ETL vs ELT
Extract, transform, and load (ETL)
A common problem that organizations face is how to gather data from multiple sources, in multiple formats. Then you'd need to move it to one or more data stores. The destination might not be the same type of data store as the source. Often the format is different, or the data needs to be shaped or cleaned before loading it into its final destination.
Various tools, services, and processes have been developed over the years to help address these challenges. No matter the process used, there's a common need to coordinate the work and apply some level of data transformation within the data pipeline. The following sections highlight the common methods used to perform these tasks.
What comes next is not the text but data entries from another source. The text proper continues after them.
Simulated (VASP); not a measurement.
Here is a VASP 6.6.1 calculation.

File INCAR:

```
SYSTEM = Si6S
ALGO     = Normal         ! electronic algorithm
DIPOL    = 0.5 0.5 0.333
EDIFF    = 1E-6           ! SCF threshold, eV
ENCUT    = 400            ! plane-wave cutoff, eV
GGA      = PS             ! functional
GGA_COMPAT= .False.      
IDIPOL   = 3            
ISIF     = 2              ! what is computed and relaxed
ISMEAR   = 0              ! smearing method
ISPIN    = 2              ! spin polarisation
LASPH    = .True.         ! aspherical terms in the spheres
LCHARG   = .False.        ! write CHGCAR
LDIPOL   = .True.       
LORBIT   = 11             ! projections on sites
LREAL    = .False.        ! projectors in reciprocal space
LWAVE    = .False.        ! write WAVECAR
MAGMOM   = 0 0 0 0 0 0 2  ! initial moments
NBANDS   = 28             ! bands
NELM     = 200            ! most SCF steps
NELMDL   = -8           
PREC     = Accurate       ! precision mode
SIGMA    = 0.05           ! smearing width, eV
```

Extract, transform, and load (ETL) process
Extract, transform, and load (ETL) is a data pipeline used to collect data from various sources. It then transforms the data according to business rules, and it loads the data into a destination data store. The transformation work in ETL takes place in a specialized engine, and it often involves using staging tables to temporarily hold data as it is being transformed and ultimately loaded to its destination.
The data transformation that takes place usually involves various operations, such as filtering, sorting, aggregating, joining data, cleaning data, deduplicating, and validating data.
Often, the three ETL phases are run in parallel to save time. For example, while data is being extracted, a transformation process could be working on data already received and prepare it for loading, and a loading process can begin working on the prepared data, rather than waiting for the entire extraction process to complete.
Relevant Azure service:
Other tools:
Extract, load, and transform (ELT)
Extract, load, and transform (ELT) differs from ETL solely in where the transformation takes place. In the ELT pipeline, the transformation occurs in the target data store. Instead of using a separate transformation engine, the processing capabilities of the target data store are used to transform data. This simplifies the architecture by removing the transformation engine from the pipeline. Another benefit to this approach is that scaling the target data store also scales the ELT pipeline performance. However, ELT only works well when the target system is powerful enough to transform the data efficiently.
Typical use cases for ELT fall within the big data realm. For example, you might start by extracting all of the source data to flat files in scalable storage, such as a Hadoop distributed file system, an Azure blob store, or Azure Data Lake gen 2 (or a combination). Technologies, such as Spark, Hive, or Polybase, can then be used to query the source data. The key point with ELT is that the data store used to perform the transformation is the same data store where the data is ultimately consumed. This data store reads directly from the scalable storage, instead of loading the data into its own proprietary storage. This approach skips the data copy step present in ETL, which often can be a time consuming operation for large data sets.
In practice, the target data store is a data warehouse using either a Hadoop cluster (using Hive or Spark) or a SQL dedicated pools on Azure Synapse Analytics. In general, a schema is overlaid on the flat file data at query time and stored as a table, enabling the data to be queried like any other table in the data store. These are referred to as external tables because the data does not reside in storage managed by the data store itself, but on some external scalable storage such as Azure data lake store or Azure blob storage.
The data store only manages the schema of the data and applies the schema on read. For example, a Hadoop cluster using Hive would describe a Hive table where the data source is effectively a path to a set of files in HDFS. In Azure Synapse, PolyBase can achieve the same result — creating a table against data stored externally to the database itself. Once the source data is loaded, the data present in the external tables can be processed using the capabilities of the data store. In big data scenarios, this means the data store must be capable of massively parallel processing (MPP), which breaks the data into smaller chunks and distributes processing of the chunks across multiple nodes in parallel.
The final phase of the ELT pipeline is typically to transform the source data into a final format that is more efficient for the types of queries that need to be supported. For example, the data may be partitioned. Also, ELT might use optimized storage formats like Parquet, which stores row-oriented data in a columnar fashion and provides optimized indexing.